Jason Shulman, Moving Pictures at Ashley Saville Gallery, Fleet Street, London, May 2026  – Word is the opening was packed, that nothing could be properly seen in terms of the art on the walls, that it was quite a party: always good to see a new art space opening, this one is smack bang in the middle of London’s Fleet Street and that glorious bookshelf of every architectural style ever that the street offers those who look up. It was always going to be the better option to go see this latest Jason Shulman exhibition at the new Ashley Saville Gallery on the first proper day rather than on the opening night.  

Jason Shulman is an always interesting artist, you never quite know what you might get next, where he might take it, yet somehow it all makes perfect sense in terms of his identity as an artist. The gallery statement talks of him as a “romantic artist” and points out his themes – loss, memory, nostalgia, death, the porous membrane between joy and pain, time and space, forgetting and remembering…” – Time and space particularly jumps off the walls here, well not so much jumps as much as it quietly suggests. Working, as he often does, with light, with illusion and yes, that with those suggestions; this time via photography, emotionally moving images of moving images, long exposure pieces, photographs of moving pictures that play with time (is play the right word here? These are surely not playful pieces, although, maybe they are?).
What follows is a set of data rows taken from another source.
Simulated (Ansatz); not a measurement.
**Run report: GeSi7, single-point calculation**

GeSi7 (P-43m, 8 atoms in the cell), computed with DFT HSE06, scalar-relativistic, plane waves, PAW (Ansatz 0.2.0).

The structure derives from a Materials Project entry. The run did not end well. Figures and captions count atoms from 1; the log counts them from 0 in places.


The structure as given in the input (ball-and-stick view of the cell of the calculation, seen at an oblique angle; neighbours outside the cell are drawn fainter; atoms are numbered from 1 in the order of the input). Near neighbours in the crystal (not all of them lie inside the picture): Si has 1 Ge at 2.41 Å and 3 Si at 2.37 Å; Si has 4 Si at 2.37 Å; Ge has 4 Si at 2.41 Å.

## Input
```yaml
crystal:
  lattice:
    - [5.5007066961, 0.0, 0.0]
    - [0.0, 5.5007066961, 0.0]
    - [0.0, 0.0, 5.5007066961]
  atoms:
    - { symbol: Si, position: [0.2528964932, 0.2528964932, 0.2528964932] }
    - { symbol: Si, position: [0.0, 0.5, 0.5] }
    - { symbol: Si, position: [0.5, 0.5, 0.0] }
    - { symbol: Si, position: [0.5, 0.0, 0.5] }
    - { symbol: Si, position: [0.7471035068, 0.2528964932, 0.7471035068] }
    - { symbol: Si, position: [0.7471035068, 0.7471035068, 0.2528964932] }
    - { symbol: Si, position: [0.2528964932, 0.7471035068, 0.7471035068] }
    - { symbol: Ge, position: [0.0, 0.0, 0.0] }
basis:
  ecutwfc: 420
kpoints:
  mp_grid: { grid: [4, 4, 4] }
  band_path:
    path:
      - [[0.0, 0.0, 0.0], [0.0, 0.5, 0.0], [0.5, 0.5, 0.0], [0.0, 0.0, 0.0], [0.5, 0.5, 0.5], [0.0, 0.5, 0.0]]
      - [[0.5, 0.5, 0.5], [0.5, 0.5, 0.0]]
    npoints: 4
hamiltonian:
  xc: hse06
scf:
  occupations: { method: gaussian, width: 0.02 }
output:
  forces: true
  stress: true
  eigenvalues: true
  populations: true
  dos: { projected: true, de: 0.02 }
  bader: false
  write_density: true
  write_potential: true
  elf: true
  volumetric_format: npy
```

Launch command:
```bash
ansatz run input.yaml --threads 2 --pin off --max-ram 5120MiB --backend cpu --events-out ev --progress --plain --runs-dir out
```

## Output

“His first photographic work along these lines was the well-known Photographs of Films series, in which he gathers the entirety of a feature film into a single image. The ‘kiss’ photographs shown today are a refinement of this idea. By subjecting screen kisses to this process, he shows us the essence, not just the image, of a kiss – the impulse as well as the consummation: so the face of the unkissed, the not-yet kissed co-exists with the kiss itself”.

But then, alongside the kiss pieces, or the long exposure of Disney’s Lady and The Tramp and that spaghetti moment there’s the potential uneasiness of those slurred shots of masturbating men at the moment of climax. Shulman, so we are told, is ‘not at all uncomfortable’ with his masturbators. ‘Everyone does it. Why are we so weird about it?’ – No, it isn’t uncomfortable to look at them in these Cum Shots blurred and (almost) beautiful, and it certainly makes for an interesting scan along the gallery wall (and the question of where’s the cum has landed?) before you go back to other wall and the stand-alone piece that is now the almost orgasmic joy of Roger Bannister (orgasmic now that you look at it in this context or maybe it always was?) and that four minute mile barrier being broken in very English 1950s grey rather then black and white. 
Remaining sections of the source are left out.